There's something romantic about barrel tasting, whether wine, spirits, or even vinegar, the thrill of liquid in flux, at a precise moment of its evolution.
That's the atmosphere that Barrique, the new Jackson Square wine bar near Quince, tries to capture. A rack of barrels behind the bar are just for show, since Barrique's eight private-label wines are actually dispensed through a custom-made tap system. According to the folks here, tapping real barrels of wine isn't feasible, since the quality of the wine would start to decline immediately after opening with exposure to air ― unless you could guarantee selling a whole barrel (about 55 gallons) in one night.
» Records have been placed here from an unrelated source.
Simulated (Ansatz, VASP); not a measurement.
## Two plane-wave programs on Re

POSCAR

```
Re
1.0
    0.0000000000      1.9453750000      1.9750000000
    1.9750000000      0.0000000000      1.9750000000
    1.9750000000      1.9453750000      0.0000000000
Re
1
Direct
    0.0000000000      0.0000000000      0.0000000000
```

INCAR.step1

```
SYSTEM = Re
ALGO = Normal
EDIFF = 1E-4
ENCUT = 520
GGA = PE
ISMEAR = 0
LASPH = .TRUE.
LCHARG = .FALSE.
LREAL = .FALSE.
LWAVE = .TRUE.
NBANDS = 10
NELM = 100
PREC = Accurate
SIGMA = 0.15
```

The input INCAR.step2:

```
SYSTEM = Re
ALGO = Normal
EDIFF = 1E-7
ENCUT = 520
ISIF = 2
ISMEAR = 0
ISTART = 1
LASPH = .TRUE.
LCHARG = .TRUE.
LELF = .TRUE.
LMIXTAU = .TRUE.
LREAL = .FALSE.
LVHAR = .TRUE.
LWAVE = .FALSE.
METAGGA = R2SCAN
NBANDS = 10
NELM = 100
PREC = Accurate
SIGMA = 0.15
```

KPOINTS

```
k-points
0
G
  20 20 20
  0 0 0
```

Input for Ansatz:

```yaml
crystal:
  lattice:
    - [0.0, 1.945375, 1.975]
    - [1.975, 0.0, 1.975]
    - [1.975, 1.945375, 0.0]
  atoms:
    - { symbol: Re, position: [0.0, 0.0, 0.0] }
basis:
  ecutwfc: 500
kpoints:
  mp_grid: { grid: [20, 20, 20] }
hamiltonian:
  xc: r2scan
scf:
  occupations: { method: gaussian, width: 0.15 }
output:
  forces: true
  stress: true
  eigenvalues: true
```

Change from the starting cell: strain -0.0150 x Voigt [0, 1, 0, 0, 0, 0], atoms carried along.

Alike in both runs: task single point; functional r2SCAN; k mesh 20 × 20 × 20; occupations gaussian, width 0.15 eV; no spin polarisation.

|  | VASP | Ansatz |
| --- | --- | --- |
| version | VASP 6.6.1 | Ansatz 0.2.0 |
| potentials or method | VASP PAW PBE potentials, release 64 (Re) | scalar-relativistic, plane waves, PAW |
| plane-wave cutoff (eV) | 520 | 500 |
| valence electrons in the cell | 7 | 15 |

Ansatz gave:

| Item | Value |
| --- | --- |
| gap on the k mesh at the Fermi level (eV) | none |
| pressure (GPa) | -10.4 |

The eight house wines are available by the glass ($7-$14), the flight ($15), or half-liter ($21-$42). All are of good- quality, sourced from wineries in Mendocino, Napa, and Sonoma counties, though Barrique doesn't reveal which winery a particular pour is from. As a result, your attention is on the wine itself, free from labels or expectations, so you focus on the grape and the winemaking talent behind it. That's the idea, anyway.
Find a seat up front if you crave a more rustic feel, or grab a table in the back, where there's a bit more designer flair. Draft and bottled beers are available. And if you're not the type to just let go and enjoy the unknown, bottled (and labeled) wines are on offer, too. The staff is knowledgeable, and flights Barrique's menu described as "guaranteed to be interesting" actually were.
From the bottle (part of a flight we tasted), we loved an unusual Botani dry Muscat from Málaga in southern Spain - it had a fragrance of orange blossoms, yet was crisp and subtle. From the "barrel": a Petite Syrah made from grapes grown in Sonoma County's Rockpile region, all blueberry pie on the nose, fruity without proving overwhelmingly big or sweet on the palate.